Passive design principles: a win for you and the environment

Imagine you could build a new house, so well designed that it didn’t require much in the way of artificial heating or cooling thereby making it affordable to run and perfectly comfortable all year round. Sounds ideal, right? The cost to build a new home is a big enough outlay so reducing running costs would certainly be a bonus. Such an energy efficient home is not only possible but it’s encouraged with the use of passive design principles.

Passive design principles are about careful design and quality construction as well as working with the local climate. It’s ‘passive’ in that the building envelope does most of the work to maintain comfortable temperatures so there’s less reliance on air conditioners in the summer and heating units in the winter. This of course means cheaper power bills – and we all like that!

Passive design principles incorporate building features such as:

  • orientation
  • thermal mass
  • insulation
  • glazing

These work together to take advantage of natural sources of heating and cooling, such as sun and breezes, and to minimise unwanted heat gain and loss.

Let’s take a closer look at these features in relation to the Valley Series house designs.


When you build a new house one of the most important decision is where it will be positioned on your block of land. Let’s be clear, aspect isn’t just about finding a good view. Good orientation can be achieved on almost any block of land, even small blocks, with careful design. In the southern hemisphere, making the most of that northern aspect is a key factor with passive design principles. The ideal is to optimize the orientation of the home for solar gain in winter with appropriate shading for summer.

Comfortable living

Valley Homes created the Valley Series to provide clients with the style of an architectural home, the flexibility of mix and match home design and the advantages of passive design principles.

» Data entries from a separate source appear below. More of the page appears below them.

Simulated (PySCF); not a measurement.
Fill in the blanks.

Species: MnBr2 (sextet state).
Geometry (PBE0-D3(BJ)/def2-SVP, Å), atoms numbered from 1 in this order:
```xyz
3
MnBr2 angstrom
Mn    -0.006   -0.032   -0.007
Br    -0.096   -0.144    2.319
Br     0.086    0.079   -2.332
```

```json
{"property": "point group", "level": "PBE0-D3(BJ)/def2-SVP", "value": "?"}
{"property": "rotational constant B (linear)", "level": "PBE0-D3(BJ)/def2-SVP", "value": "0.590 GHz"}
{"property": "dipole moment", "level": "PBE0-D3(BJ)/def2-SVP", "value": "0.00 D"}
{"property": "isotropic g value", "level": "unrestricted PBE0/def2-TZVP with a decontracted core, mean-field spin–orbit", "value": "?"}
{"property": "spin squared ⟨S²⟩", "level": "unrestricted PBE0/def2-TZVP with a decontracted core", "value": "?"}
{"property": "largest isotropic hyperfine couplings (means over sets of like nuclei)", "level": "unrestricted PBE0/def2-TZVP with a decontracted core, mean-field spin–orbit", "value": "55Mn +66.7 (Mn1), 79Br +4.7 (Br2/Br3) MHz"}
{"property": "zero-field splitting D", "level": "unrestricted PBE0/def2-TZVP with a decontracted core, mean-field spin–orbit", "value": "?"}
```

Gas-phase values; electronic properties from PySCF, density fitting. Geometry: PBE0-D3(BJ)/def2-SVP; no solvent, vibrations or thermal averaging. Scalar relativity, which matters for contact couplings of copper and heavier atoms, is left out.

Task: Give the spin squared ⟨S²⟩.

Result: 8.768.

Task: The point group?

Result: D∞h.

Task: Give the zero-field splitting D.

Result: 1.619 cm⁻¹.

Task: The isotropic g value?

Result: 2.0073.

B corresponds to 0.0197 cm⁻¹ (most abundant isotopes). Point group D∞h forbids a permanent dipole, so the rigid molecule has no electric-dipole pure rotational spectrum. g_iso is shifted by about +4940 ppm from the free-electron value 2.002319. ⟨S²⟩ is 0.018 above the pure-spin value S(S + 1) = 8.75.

The six Valley Series floor plans all include generous living areas that create a sense of space and openness connecting to the alfresco area. If orientated to the north, these house designs also ensure passive solar gain for the rooms that most need it. Living areas and the kitchen are usually the most important locations for passive heating because they are used day and evening. Polished concrete or tiling across the floors can create a thermal mass to absorb the winter sun and continue radiating that heat once the sun has gone down.

The Valley Series offers great flexibility with a variety of front and rear designs to choose from. The rear designs each have covered outdoor areas. By choosing a northern orientation, the deep verandahs create ample shade in the summer but allow the area to be bathed in the low-hanging winter sun so that outdoor entertaining can be enjoyed all year round. The Valley Series house designs are well suited to the climate of the Newcastle and Hunter Valley region.

Passive design principles also take advantage of variable cool breezes. In Newcastle and the Hunter Valley we all know what a difference it makes when a Southerly blows in after a hot Summer day. It’s a relief to feel that cool air blow through house, shifting the stale and oppressive heat of the day. With the Valley Series good ventilation is evident in each of the floor plans as the flow of air can be channeled through the house from the front to the back. Louvre windows can also be strategically incorporated into the house design to draw cool air through the home.

In contrast, it’s just as important to minimize unwelcome draughts in cooler months. Valley Homes uses only high quality doors and windows that meet the mandatory minimum specification ( AS 2047) which means they have been tested for maximum deflection under wind pressure, air leakage, and water penetration resistance. Top quality glazing and insulation contributes to an energy efficient home.

Climate matters

One of the key factors in applying passive design principles is understanding the local climate. Australia has eight main climate zones specified by the National Construction Code and it’s important to understand that different passive design strategies suit different climates. When you build a new house ensure it’s designed to suit your climate zone.

Choose a local builder that ‘gets it’

This is a great reason to choose a Newcastle builder like Valley Homes. Working in Newcastle and the Hunter Valley for over 50 years, we know the local climate and we’re aware of the ways in which it’s changing. We know that great architecture and passive design principles can make a huge difference to the quality of construction as well as quality of living. We also understand that when clients choose to build a new house they expect it to also be an energy efficient home. Valley Homes is the local home builder with the experience to meet all these needs and your expectations – contact us today to find out more.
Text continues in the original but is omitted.